I used to have time to read my comics in a coffee shop. Now I have to read them in the bathroom. Then I write reviews of them. I wash my hands in between.
TEEN TITANS #28
Okay, okay, here’s where I give Marvel a break and return my ire to where it truly belongs: DC Comics.
Let me see if I completely understand what’s going on in
this book: So Bart Allen, Kid Flash, is actually some kind of revolutionary
from the future. He traveled back to OUR time as some sort of witness
protection program or something. But the law of the future is still looking for
him there. I guess he was a leader in the organization, bad person, caused a
lot of trouble. Now, in about as loose a connection to Forever Evil as you can
get, the Crime Syndicate has thrown him (and all his teammates) back to the
future where he’s a wanted criminal and now he’s on the hook and standing trial
for his crimes.
So, as the way in comics, his team has been torn between
upholding the law of this new time they have found themselves in and helping
out their friend who they, of course, don’t believe is as bad as all that, all
evidence to the contrary. So they’ve been fighting with the locals, fighting
with each other, arguing with the version of Brainiac 5 that’s in charge
(because in these future scenarios you KNOW there’s a Brainiac 5 nearby). And
now they are stuck in the middle trying to keep the remaining revolutionaries,
excited by Bart’s return, from killing all the people in charge (The
Functionary).
Maybe I’m too old to be reading this book. It just seems so…trite.

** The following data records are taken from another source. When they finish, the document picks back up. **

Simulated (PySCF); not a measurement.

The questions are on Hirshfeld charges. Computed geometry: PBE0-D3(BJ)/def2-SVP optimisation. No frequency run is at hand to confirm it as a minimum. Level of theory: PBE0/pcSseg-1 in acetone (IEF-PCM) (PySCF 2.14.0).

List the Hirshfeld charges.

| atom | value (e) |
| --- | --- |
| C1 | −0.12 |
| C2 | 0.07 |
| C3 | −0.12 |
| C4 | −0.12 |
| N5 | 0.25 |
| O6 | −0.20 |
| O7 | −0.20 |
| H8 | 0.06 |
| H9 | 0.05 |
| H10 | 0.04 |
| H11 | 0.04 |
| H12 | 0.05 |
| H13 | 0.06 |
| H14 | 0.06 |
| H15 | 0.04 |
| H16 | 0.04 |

“After all we’ve been through, as Titans, as friends, why
didn’t you tell us? We could have helped you!”
“You have to see him for who he is! Not who you desperately
want him to be!”
“In my head I understand she’s right. In my heart he’s still
that goofball who borrowed my shirt to be annoying”
Blergh. This is written worse than 90210. Both of them. Except for the episode about gun control in the first series, the one where David Silver's friend with the cowboy hat accidentally kills himself. That one is legendary television. I digress.
Then THEN We discover that the whole thing, the whole
leading the rebellion, Bart’s entire motivation is all about survivor’s guilt
from his parents and wanting to make them proud.
That’s it.
And it takes his sister showing up in a giant ass spaceship
threatening to blow up EVERY living thing in the vicinity, Rebellion and
Functionary (and Titans) just to end the rebellion.
“But what would our parents want??” “They’d want you to come
home” And hug and collapse.
Vomit.
Just clichéd and lazy writing. Then there’s the obligatory
ending scene where they all stand up for Bart’s judgment, he’s remanded to a
prison planet and his team shouts an uproar but Bart says no, don’t fight it.
Not because it’s the LAW that he just subjected himself to, but because his
jailers are time travelers and would only hunt them all down forever if they
were to bust him out. So the message here is ‘don’t break the law because it’ll
be a great big hassle for the rest of their lives’. Aces.
THEN in the first surprising moment of the book, the
Solstice character who is in love with Bart, was imprisoned with him way back
at the start refuses to be left behind without him and insists she go with him.
The magistrates say ‘Absurd, you have committed no crime”. SO SHE BLASTS HIM!
And then says ‘there’s my crime, take me away!’ This is pretty serious! They
are changing the game!
I’ll stick around for the next issue, mostly because the
series is over in a couple issues, but this thing just never seemed to click with
me. Again, I’m probably too old.
And who’s this damn Superboy that’s along for the ride? This
isn’t the regular Superboy! Get offa my lawn!